This first example is a lick that Slash repeats several times at the end of the Sweet Child o' Mine's solo (GnR tunes down a 1/2 step and therefore this is really Eb Pentatonic Minor).

Repeated Sweet Child o Mine Lick

Next is an ascending run toward the end of Jimmy Page's solo in Good Times, Bad Times. Notice how this run is just a sequence applied to the above pattern.

Ascending Run From Good Times Bad Times

Once you become familiar and comfortable with the Pentatonic Minor scale, you'll find it to be a valuable addition to your guitar-playing arsenal. Transcribing guitar music (i.e. figuring it out by ear) is always easier when you know the key and scale(s) that are being used. With so many songs based around the Pentatonic Minor scale, often you can just identify a few notes and immediately recoginize one of the Pentatonic Minor patterns. From that point forward, you know a set of notes that are highly likely to show up in the remainder of the solo or lick.

Additionally, knowledge of the scale is a valuable asset when improvising or writing songs. Some may consider the scale cliche. But there's a reason why so many people use the scale - it sounds good! So, if you judiciously incorporate it into your improvising and/or song writing, chances are it's going to sound good - especially if you make practicing the scale part of your normal routine and develop a level of technical comfort with the scale.

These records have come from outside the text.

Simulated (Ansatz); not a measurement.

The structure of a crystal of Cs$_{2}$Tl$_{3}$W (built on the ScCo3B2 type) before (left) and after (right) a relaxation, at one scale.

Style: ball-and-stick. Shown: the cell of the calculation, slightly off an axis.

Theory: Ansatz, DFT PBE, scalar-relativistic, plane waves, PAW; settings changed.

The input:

From a musical perspective, there are some interesting characteristics of the Pentatonic Minor scale. Firstly, it incorporates the two most powerful intervals of the octave, namely the perfect 4th and the perfect 5th. Of course, every scale has a root. Therefore, with just the root, 4th and 5th, we have three of the five notes. Almost all scales have a third in order to establish major vs. minor tonality. So if we pick one note to include between the root and the 4th, it makes sense for it to be the minor 3rd. If we were to choose the major 3rd, we would have a full major third interval between the first two notes of the scale and the second two notes would be consecutive - that would be odd. The addition of the final note between the 5th and the ocative is chosen similarly such that it is a minor third above the 5th and a whole tone (2nd) below the octave. In many ways, this is a logical way to divide up an octave into five notes.

Another aspect of the Pentatonic Minor scale that's nice for guitar players is that 3 of the five notes are spaced a whole tone apart. This means that three of the notes can be bent up a whole tone (a very common bending interval) and land on another note in the scale.

Knowledge of the Pentatonic Minor scale is also important because of its relationship to other scales. One example of such a scale is the Pentatonic Major scale. Just as the Natural Minor scale shares the same notes as it's relative Major scale, the Pentatonic Minor shares the sames notes with it's relative Pentatonic Major scale. To get the Pentatonic Major scale, you just take the minor 3rd of the Pentatonic Minor scale and make it the root. This means once you learn all five patterns for the Pentatonic minor, you've also learned all the patterns for the Pentatonic Major (nice...).

Another example is the Blues scale. The blues scale is constructed by taking the Pentatonic Minor scale and adding one more interval, the flatted 5th. This gives three chromatically spaced notes: 4th, flatted 5th, and the 5th. Since most rock music evolved out of the Blues, the Blues scale is an important scale to know. In particular, Jimmy Page from Led Zeppelin was especially fond of the Blues scale. For example, the riff to Heartbreaker was constructed directly from the Blues scale, flatted 5th and all.